The draft Maharashtra Groundwater (Development and Management) Rules, 2018 — for which the Devendra Fadnavis government has invited comments — states that any farmer intending to cultivate a crop which is “water-intensive” will have to apply to a Watershed Water Resources Committee (WWRC) 30 days before the sowing period of the crop.
The WWRC — it is headed by the chairman of the concerned taluka/block-level panchayat samiti and with members that include the block development officer, elected representatives of the district/zilla parishad, and officials from the water supply and sanitation, agriculture and animal husbandry departments — will then consult the senior district geologist of the Groundwater Surveys and Development Agency (GSDA).
Based on that, the committee shall “communicate, within thirty days from the date of receipt of application, in writing to the applicant, about its decision regarding acceptance or refusal. for cultivation of (the) water-intensive crop”.

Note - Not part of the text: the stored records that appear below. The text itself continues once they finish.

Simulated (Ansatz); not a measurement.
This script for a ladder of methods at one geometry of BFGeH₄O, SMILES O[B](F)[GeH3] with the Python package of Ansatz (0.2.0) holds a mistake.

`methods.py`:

Earlier this month, the Maharashtra government made purchase of any farm commodity below the official minimum support price (MSP) by even a private trader an offence attracting a one-year jail term and a fine of Rs 50,000.
The draft rules for groundwater mandate the grower to furnish an undertaking “that he will use micro-irrigation methods” for growing the water-intensive crop. Incidentally, the rules do not explicitly mention the crops that are “water-intensive”. Nor is there any definition of the “notified areas”, where these cropping restrictions would apply.
GSDA officials told The Indian Express that sugarcane and banana would fit the definition of “water-intensive” crops. They said the original Maharashtra Groundwater (Development and Management) Act of 2009 — under which the draft rules have been made — was also silent on this. “We may have to seek further clarification from the Water and Land Management Institute (WALMI), Aurangabad or the state agricultural universities,” they noted.
As regards “notified areas”, the officials said that these would basically refer to those watersheds — Maharashtra has 1,531 of them — that are categorised as over-exploited or critical, where the rates of groundwater extraction exceed annual recharge level.
There are 80 such watersheds in Maharashtra, which include 13 in Ahmednagar, 12 in Jalgaon, 11 in Nashik, nine in Amravati, seven each in Pune, Solapur and Latur, six in Sangli, three in Osmanabad, two in Buldhana, and one each in Satara, Aurangabad and Jalna. While Jalgaon is India’s largest banana-growing district, the others (barring Buldhana and Amravati) have major sugarcane-growing tracts.
The draft rules have proposed that district officers of the agriculture department be assigned the task of preparing cropping plans for the “notified areas” in consultation with the WWRCs. Such plans should take into account the cropping pattern of the area as per the agro-climatic zone in which it is located, the average water consumption for each crop as determined by WALMI, the precipitation levels in the previous hydrological cycle, and the GSDA’s assessment.
The agriculture department “shall make all possible combination of crops that could be cultivated within the notified area until the total water requirement of all the crops in a given season is less than or is equal to groundwater available for that season”. In the event water-intensive crops are grown, the area under them will not be allowed to “exceed the area of the (same) crops taken in the previous year”. The farmer, in this case, will have to seek special permission from the WWRC/GSDA, while “mentioning the name of the crop and the area to be cultivated, along with the payment of fees as decided by the State Groundwater Authority, if any”.
Raju Shetti, farmer leader and Lok Sabha MP from Hatkanangale constituency that includes Kolhapur district, criticised the rules, claiming these will add one more layer of bureaucracy and promote rent-seeking.
“The government seems to want to extend ease-of-doing-business for everybody, except the farmer. Farmers plant sugarcane and banana only because these are crops that give some return. If the government wants to wean farmers away from them, they should make other crops financially rewarding enough,” he said.
GSDA officials said that the deadline for inviting objections and suggestions to the draft rules is August 31, but “we might extend them till end-September”.